- The Bank of Japan changed the terms of the most dovish monetary policy effort with a fix on a JGB yield and curve
- At the most hawkish end of the curve, the Fed held rates and stated clearer intentions of a hike ahead
- Collectively, monetary policy’s influence over the market is fading quickly towards an ultimate cliff
While the immediate volatility following the collective influence of the Federal Reserve and Bank of Japan rate decisions was restrained, the fundamental influence to the system is particularly weighty. The BoJ’s efforts represent the extreme ‘dovish’ end of the monetary policy curve, while the Fed defines the current ‘hawkish’ peak. Both made efforts to cement that position on the spectrum and to even further the reach in the scale. Yet, despite the contrast, both also further erode the overall effectiveness of monetary policy. And, when this particular pillar of financial motivation falters; the result to the markets will be dramatic.
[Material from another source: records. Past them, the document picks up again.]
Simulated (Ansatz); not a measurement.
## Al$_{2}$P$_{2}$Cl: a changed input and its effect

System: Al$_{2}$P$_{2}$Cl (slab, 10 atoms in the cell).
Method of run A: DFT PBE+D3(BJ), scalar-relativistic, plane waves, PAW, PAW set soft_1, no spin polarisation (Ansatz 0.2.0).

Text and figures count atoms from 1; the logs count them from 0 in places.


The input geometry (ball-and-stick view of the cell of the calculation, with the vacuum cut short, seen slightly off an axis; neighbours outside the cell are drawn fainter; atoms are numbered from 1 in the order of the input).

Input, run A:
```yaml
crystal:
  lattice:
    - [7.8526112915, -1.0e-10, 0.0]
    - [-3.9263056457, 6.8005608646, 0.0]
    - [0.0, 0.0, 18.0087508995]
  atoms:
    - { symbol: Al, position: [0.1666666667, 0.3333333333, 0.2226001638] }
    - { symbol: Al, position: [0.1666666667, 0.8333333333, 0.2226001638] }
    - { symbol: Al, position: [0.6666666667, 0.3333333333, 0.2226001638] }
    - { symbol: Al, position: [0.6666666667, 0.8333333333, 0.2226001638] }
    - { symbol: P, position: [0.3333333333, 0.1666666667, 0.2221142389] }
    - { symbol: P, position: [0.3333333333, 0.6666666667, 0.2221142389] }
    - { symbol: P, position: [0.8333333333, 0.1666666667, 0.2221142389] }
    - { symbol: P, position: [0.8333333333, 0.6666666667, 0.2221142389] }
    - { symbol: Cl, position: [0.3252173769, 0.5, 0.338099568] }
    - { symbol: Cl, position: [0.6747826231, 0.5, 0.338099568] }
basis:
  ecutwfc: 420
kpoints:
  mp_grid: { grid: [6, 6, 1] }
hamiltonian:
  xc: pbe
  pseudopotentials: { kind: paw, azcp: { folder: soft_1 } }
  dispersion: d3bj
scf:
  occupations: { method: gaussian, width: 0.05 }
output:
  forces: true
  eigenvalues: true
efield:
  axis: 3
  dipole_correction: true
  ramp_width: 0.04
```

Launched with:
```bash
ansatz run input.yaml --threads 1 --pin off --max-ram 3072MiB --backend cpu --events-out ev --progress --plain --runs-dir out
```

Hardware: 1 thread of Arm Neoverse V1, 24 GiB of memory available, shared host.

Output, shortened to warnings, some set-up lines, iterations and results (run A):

Looking back at the Japanese and US central banks’ decisions this past session, we can see the material of their efforts to progress their agenda…and the sense of skepticism in the markets that shadows it. Having recognized an unfavorable market response and little economic traction to its previous introduction of negative rates (January) and upgrade to QE (July), the BoJ decided to shift its focus away from surprise escalations. The BoJ scrapped its monetary base target and vowed to pursue an overshoot of 2 percent inflation, maintain a zero percent 10-year JGB yield and support the yield curve. This can be construed as a decision to bow to market influence and prevent a financial crisis rather than find the storm. For the Fed, a hold was accompanied by a clearer signal for a hike than we have seen in some time. A median forecast for a hike in 2016 in the SEP, three dissenting votes and language more explicit to intentions set the tone.
For a market reaction, the currencies responded with a move that contradicted normal expectations – the Yen appreciated and the Dollar advanced. Efforts to devalue the former and indirectly/unintentionally lift the latter through forward guidance have faltered. Skepticism in response to policy efforts has become commonplace and virtually immediate, and that should concern investors and traders. In the underlying fundamental assessment of markets, speculative reach beyond fundamental footing has grown to troubling proportions. A critical support to this climb has been confidence in (or at least an attempt to take speculative advantage of) monetary policy. What happens when this strut breaks?